My thanks for having set me thinking and distracting me so usefully from the work I should have been doing these last hours!

Best wishes, as always,

David

The first humanist oration delivered by an Englishman?

Posted in Humanism by bonaelitterae on 11 November, 2009

I am not really one for recording ‘firsts’, just as I try to avoid the Romantic propensity to desire to identify an author by name — ‘anon.’ is for me as noble a designation as any; ‘firsts’ need only recording in Books of Records. But I have just made a discovery — a small one — so indulge me this once.

As I have mentioned before, I have been preparing an appendix of previously unpublished texts for the fourth edition of Roberto Weiss’s Humanism in England. They include two orations by the Veronese humanist Antonio Beccaria, secretary to Humfrey, duke of Gloucester. They were both written in 1444 and both relate to the negotiations surrounding Henry VI’s marriage to Margaret of Anjou. Weiss noted their existence in his addenda but did not linger long on them; they have not received scholarly attention since. They are not unaccomplished with some fine rhetorical turns, but what has recently interested me is the question of whether Beccaria, the stated author, was in fact their orator. I began to wonder about this when I thought more closely about the title given to the first speech; the phrasing in one of the two manuscripts reads ‘Oratio exhortatoria ad pacem ad regem francie per legatos regis anglie composita per antonium beccariam veronensem’ — phrasing that suggests that Beccaria may have composed the oration in order for it to be delivered by one of the English delegation to France, led by the Earl of Suffolk, in May 1444. Considering the membership of that delegation, I was struck by the presence of Adam Moleyns, then dean of Salisbury and Keeper of the Privy Seal, later to be raised to the episcopacy only to have his life just short by the rebels of 1450.  What is more, he is remembered, in the words of the Oxford DNB, as ‘one of the most respected of the few English humanist scholars of his day’. In truth, that respect did not add up to much: a passing reference to his humanitas in a letter of Poggio Bracciolini’s (also in the appendix I am providing) and lukewarm praise for his eloquence from Aeneas Sylvius Piccolomini. But could Moleyns have actually been the voicebox for Beccaria’s prose?

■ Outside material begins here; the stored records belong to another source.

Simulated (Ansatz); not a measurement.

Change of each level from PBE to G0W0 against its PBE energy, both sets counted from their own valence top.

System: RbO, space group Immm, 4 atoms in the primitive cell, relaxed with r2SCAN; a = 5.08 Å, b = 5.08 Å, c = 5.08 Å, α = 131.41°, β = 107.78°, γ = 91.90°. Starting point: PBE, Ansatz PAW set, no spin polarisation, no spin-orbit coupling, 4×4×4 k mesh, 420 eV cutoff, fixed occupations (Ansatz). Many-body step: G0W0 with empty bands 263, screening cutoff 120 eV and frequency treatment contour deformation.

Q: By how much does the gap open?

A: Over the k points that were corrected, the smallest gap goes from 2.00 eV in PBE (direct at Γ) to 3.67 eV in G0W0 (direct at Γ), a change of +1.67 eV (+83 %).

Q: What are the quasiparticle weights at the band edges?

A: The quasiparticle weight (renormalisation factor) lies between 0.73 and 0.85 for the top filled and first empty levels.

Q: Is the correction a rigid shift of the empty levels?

My hunch has become more likely when I looked further at the context of the second oration, given at the Convocation of Canterbury of October 1444. Checking that useful recent resource, the printed Records of Convocation, edited by Gerald Bray, there is a reference to lords attending on behalf of the king, led by the duke of Exeter and including Adam Moleyns, who, it is said, ‘satis eleganter aperuit … [et] apertissime delcaravit’ the king’s need for a grant to support his wedding celebrations. This is an unmistakable reference to the speech written by Beccaria — or should I say ghost-written? It seems to me highly likely that both speeches were composed by the humanist for delivery by Moleyns, thus making by my calculation Moleyns to be the first Englishman to utter the new Ciceronian Latin on an embassy or in Convocation.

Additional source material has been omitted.